‘Apocalyptic’. That is how one major PV provider described the news of the government’s cut to the feed-in tariff.
Everyone had expected bad news for weeks. In fact, as I wrote last week, a careful campaign of expectation management through what appeared to be strategic leaks from the government meant that the halving of the FIT from 43.3p/kWh to 21p/kWh was not a major surprise to anyone.
What was a massive shock was the government’s decision to hit social landlords harder than any other sector and slash the FIT to just 16.8p/kWh for multiple installation ‘aggregated’ PV schemes.
This was a worse than worse case scenario for most landlords. The move has effectively shattered the solar dreams of the social housing sector – and with it, any prospect passing on the benefits of reduced bills to their tenants, many of whom are low-income vulnerable people, and all of whom have paid for the scheme through their energy bills to date.
As I have blogged in past weeks, this is an increasingly familiar story: owner occupiers reaping the rewards of green schemes ahead of poorer non-home owners.

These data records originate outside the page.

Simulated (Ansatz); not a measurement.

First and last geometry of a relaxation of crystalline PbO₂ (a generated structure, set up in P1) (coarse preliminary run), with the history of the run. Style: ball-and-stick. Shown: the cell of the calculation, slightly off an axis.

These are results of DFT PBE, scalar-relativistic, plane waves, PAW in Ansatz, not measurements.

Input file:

The government is planning to exclude social landlords from accessing the fuel poverty pot of the Energy Company Obligation – or ECO – funding which is paid for by energy companies through consumer’s bills to subsidise retrofit works in the forthcoming green deal.
The National Housing Federation has warned that this could have a devastating impact on landlords’ ability to deliver energy savings through the green deal for their tenants.
In both cases the end result is the same: an increased risk of the most vulnerable people sliding into fuel poverty and their landlords having no funding to help them out.
That’s why Inside Housing has launched its new campaign - Green Light. The campaign has two simple aims.
The first is to ensure landlords get equal access to ECO funding – all we ask is that social landlords are on an equal playing field to other sectors. Already, as we report this week – and following my analysis of Chris Huhne’s rhetoric last week – there appears to be a softening on the government’s position on this, so a win is achievable.
Second, that social housing schemes are classified as ‘community projects’ rather than aggregated schemes.
The only ray of light so far, as tipped in last week’s blog, is that the government is considering helping PV schemes that can be demonstrated to have a community, rather than commercial purpose.
It said on Monday it would consider helping ‘genuine community projects to be able to benefit from the FIT’.
This is vague – but it is the best we can expect to win. Once again, we are not calling for special treatment; we simply don’t think it is fair that the most vulnerable and poor are hit the hardest.
If you agree then we want to you sign up to our campaign.
In only a day and half we already won the backing of figures like Green Party MP Caroline Lucas alongside energy giants E.ON, the UK Green Building Council, Sustainable Homes, Chartered Institute of Housing, National Housing Federation, Northern Housing Consortium, PRP Architects, a host of contractors and solar providers such as Carillion, and landlords including Peabody and Affinity Sutton.
We need cross sector support to fight for the right to protect the fuel poor and get the support the sector needs to deliver the government’s carbon reduction targets. Please sign up.
So now the fall out of the FITs cut. As we report this week, rent-a-roof schemes, in which third party PV providers offer free PV in exchange for a portion of the FIT, have been stopped in their tracks.
None have taken place so far because of ongoing wrangles with lenders over the impact the deals could have on the value of bank’s security.
But progress was being made on this front. The first deals were coming to the fore – indeed there is one deal on the brink of completion that could end up being a testament to what could have been; a solitary product of millions of pounds and months of resources that now look to have been wasted.
Trowers & Hamlins warn landlords face an expected £5 million of wasted ‘abortive costs’. That spend equates to a lot of retrofit measures – or homes for that matter.
For self-funded schemes, now is the time to return to the drawing board and hope that the returns needed to pay for the cost of capital still add up.
For many it won’t.
The government is now claiming that it warned to expect a return of 5 per cent and that should still be obtainable under the new tariff.
However, already landlords such as Peabody - which had plans to invest a massive £23 million of its own cash into PV - say otherwise.
Having done their maths, it says that based on government guidance, it anticipated a return of 7 per cent against a 5.3 per cent cost of debt. A 5 per cent return will not let its scheme wash its face so this means a major rethink.
There are other unintended repercussions of the FIT cut.
One point that should really concern the government is that a growing number of experts are warning that the sudden policy change has rocked investor confidence to the point that now the green deal, which is heavily reliant on private sector finance, is at risk.
I will be speaking to banks, institutions and private equity investors over the coming weeks to find out what the true cost of this week’s ‘apocalyptic’ FITs cut for landlords will be.